British military chiefs are facing further legal action over the alleged use of waterboarding torture techniques on suspects detained during the Troubles in Northern Ireland.
A second case has been brought by a man who claims he was subjected to the deep interrogation method as a teenager in 1972.
Similar proceedings have already been issued by Liam Holden, the last man in Northern Ireland to receive the death sentence.
Their civil actions against the Ministry of Defence (MoD) and the Chief Constable of the PSNI are due for trial at the High Court in June.
Both men allege they were tortured by soldiers during questioning at Black Mountain Barracks in Belfast.
Their solicitor, Patricia Coyle, said: "The identification of a second plaintiff who makes similar allegations against the British Army, involving the use of waterboarding at the same venue and around the same time in 1972, indicates that there may be a pattern of the use of this technique for in depth interrogation."
Mr Holden, 66, was sentenced to hang for the killing of a British solider in west Belfast in 1972.
The death penalty was commuted to life in prison before a 40-year fight to clear his name resulted in his murder conviction being quashed in 2012.
The widowed father-of-two, who always maintained the military subjected him to water torture and death threats to extract a confession for the shooting of Private Frank Bell, then launched a civil claim against the MoD and police.
According to Ms Coyle freshly discovered documents have resulted in other alleged victims being traced.
They include a detailed statement of evidence from the mother of the second, unidentified plaintiff about the distress, trauma and consequences of the in depth interrogation he was said to have endured at the age of 17.

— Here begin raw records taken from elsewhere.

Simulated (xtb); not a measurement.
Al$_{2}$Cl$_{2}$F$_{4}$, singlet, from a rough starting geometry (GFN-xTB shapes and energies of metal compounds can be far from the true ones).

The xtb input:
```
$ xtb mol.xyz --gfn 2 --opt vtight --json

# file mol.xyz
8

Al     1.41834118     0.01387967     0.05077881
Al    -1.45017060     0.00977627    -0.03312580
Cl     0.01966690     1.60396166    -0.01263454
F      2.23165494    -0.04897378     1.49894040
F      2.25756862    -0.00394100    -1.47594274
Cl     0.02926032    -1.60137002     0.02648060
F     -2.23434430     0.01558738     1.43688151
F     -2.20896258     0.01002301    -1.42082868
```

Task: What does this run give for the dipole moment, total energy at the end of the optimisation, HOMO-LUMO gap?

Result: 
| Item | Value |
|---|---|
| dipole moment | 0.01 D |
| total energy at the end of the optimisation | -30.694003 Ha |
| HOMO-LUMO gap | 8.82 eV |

Both men claim they were targeted by the army for arrest. Their writs feature allegations of the military's use of the waterboarding, and misconduct in public office by the members of interrogation units involved.
Lawyers contend that an MoD Internal Security Operations Directive which required Cabinet approval when issued in August 1972 for detentions and interrogations circumvented the domestic law in Northern Ireland at the time.
Ms Coyle said: "There may also be a pattern of the use by the MoD of the Directive to target, arrest and subject young men to depth interrogation with the possible prior authorisation of Government Ministers at Westminster at the time."
She added: "It will be open to the High Court in Belfast, on hearing the evidence of both Mr Holden and the second plaintiff at the civil trial, to conclude whether it is more likely than not that waterboarding took place in both instances.
"Both my clients welcome the opportunity to present their case to the court."